Our data show that the costs of racial animosity and discrimination extend beyond the individual to families and communities. Social scientists have written much over the last few decades about problems in black families and communities. This discussion often focuses on the so-called "broken" or "disorganized" black families, with the responsibility for these conditions commonly placed on African Americans for not maintaining their families and communities and for not adhering to certain values. In contrast, more structural and contextualized accounts of these family and community problems fault the U.S. economy for its failure to provide enough job training or jobs. Yet, to our knowledge, nowhere in the social science literature is there a serious discussion of the points made by the focus group participants about the direct and harsh impact of racial animosity and discrimination on their families, voluntary associations, and communities. The long era of racial discrimination has often reduced the energy available to African Americans to build stronger and better families and communities. While many have managed to build strong families and communities in spite of discrimination, they have done this by exerting super-human efforts that take toll in their personal health or on the ability to maximize contributions to the larger society. These focus group accounts suggest that the total cost of racial animosity and discrimination is much higher than most social science, legal, and journalistic commentaries have heretofore recognized.

African Americans remain central to the costly system of racial oppression in the United States, and they have long been among the strongest carriers of the ideals of liberty and social justice. In spite of the weight of racial oppression, most have been creative and successful in their lives and communities, and most have regularly pressed the society in the direction of greater liberty and justice. Indeed, their sense of social justice has perhaps the greatest potential for stimulating further movement by this society in the direction of its egalitarian and democratic ideals. African Americans have developed large-scale social movements twice in U.S. history, and smaller-scale movements many other times. Significantly, most African Americans have not retreated to a debilitating pessimism but have slowly pressed onward. Today, they join religious, civic, and civil rights organizations working to eradicate systemic racism, to get civil rights laws enforced, and to secure better living conditions for Americans of all racial and ethnic backgrounds. There are lessons here for all Americans concerned with eliminating systemic racism in the United States.

Today, the state and federal court systems face many challenges, not the least of which is the fact that the U.S. population is rapidly becoming less white and European and much more Asian, Latino, African, and Native American in its composition. In spite of these changes over the last few decades, however, the overwhelming majority of district attorneys, judges, and court administrators are still white. This means major and increasing problems for the court system. As the mostly white judges look across the bench at growing numbers of defendants of color, their understanding of those they face, and their ability to mete out justice, are likely to be affected by the heritage of white racism that is imbedded not only in the court systems but in all major institutions. These understandings (or lack of understanding) sometimes result in court decisions, such as the Etter decision by a California court, that do not view black workers' representations of pain and suffering from recurring racial insults as severe. In that case, racist epithets such as "Buckwheat," "Jemima," and the like were not seen as "sufficiently severe or pervasive" to warrant a judicial remedy. Yet, as we have shown, racists epithets and incidents can be veryserious, painful, and damaging to their African American targets. The hurling of even a few racist words can be a very hostile and discriminatory act, and that can in turn generate much pain, especially since even one such act can trigger memories of accumulated experiences with racism by those so targeted.
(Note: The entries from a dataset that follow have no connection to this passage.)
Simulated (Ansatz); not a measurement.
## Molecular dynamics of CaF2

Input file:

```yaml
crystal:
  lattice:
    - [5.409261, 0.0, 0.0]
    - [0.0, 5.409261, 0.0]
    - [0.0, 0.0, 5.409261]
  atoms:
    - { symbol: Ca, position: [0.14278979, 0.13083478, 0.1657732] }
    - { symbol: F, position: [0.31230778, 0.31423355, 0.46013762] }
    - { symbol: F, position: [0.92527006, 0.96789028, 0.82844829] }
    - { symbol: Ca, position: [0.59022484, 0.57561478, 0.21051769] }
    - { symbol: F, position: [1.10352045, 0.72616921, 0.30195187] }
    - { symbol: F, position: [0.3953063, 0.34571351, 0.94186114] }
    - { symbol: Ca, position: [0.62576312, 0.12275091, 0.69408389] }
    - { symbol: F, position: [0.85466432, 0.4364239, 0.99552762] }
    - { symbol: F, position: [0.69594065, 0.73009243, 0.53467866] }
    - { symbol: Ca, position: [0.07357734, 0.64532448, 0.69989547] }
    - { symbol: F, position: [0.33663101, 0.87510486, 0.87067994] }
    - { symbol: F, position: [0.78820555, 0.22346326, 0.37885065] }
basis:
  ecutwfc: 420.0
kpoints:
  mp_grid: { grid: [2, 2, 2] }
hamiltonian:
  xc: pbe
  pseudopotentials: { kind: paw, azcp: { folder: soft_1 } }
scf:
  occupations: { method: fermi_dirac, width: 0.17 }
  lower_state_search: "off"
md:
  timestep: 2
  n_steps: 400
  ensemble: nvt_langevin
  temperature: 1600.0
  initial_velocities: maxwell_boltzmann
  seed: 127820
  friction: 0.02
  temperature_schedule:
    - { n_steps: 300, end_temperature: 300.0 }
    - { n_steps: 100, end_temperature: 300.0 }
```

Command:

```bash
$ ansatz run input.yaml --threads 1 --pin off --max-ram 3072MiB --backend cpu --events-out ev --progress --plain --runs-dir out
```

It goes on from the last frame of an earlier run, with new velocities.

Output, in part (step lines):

In the Etter case, a white judge called on a jury to assess if the reported antiblack conduct would be considered severe by a "reasonable person of the Plaintiff's race." However, judging from the data in our focus groups and in studies of whites we have cited, the pain and suffering most African Americans endure because of continuing racism are likely not known to or understood by most whites, be they white jurors or other white Americans. How then can whites presume to answer the judge's critical question?

As we see it, such questions can be most meaningfully and reliably answered when there are larger, or representative, numbers of African Americans in the state and federal court systems. If we are to achieve the dream of a truly just society, we must greatly expand the input into our justice systems by African Americans and other Americans of color - at all levels, from policing, to prosecution, to administration, to courts, and to prisons. It is past time for the U.S. justice system to become much more democratic, multiracial, and multivoiced in its management and everyday operation. And it is past time for the pain, suffering, and anger that African Americans and other Americans of color confront because of widespread discrimination to be truly heard in the justice system.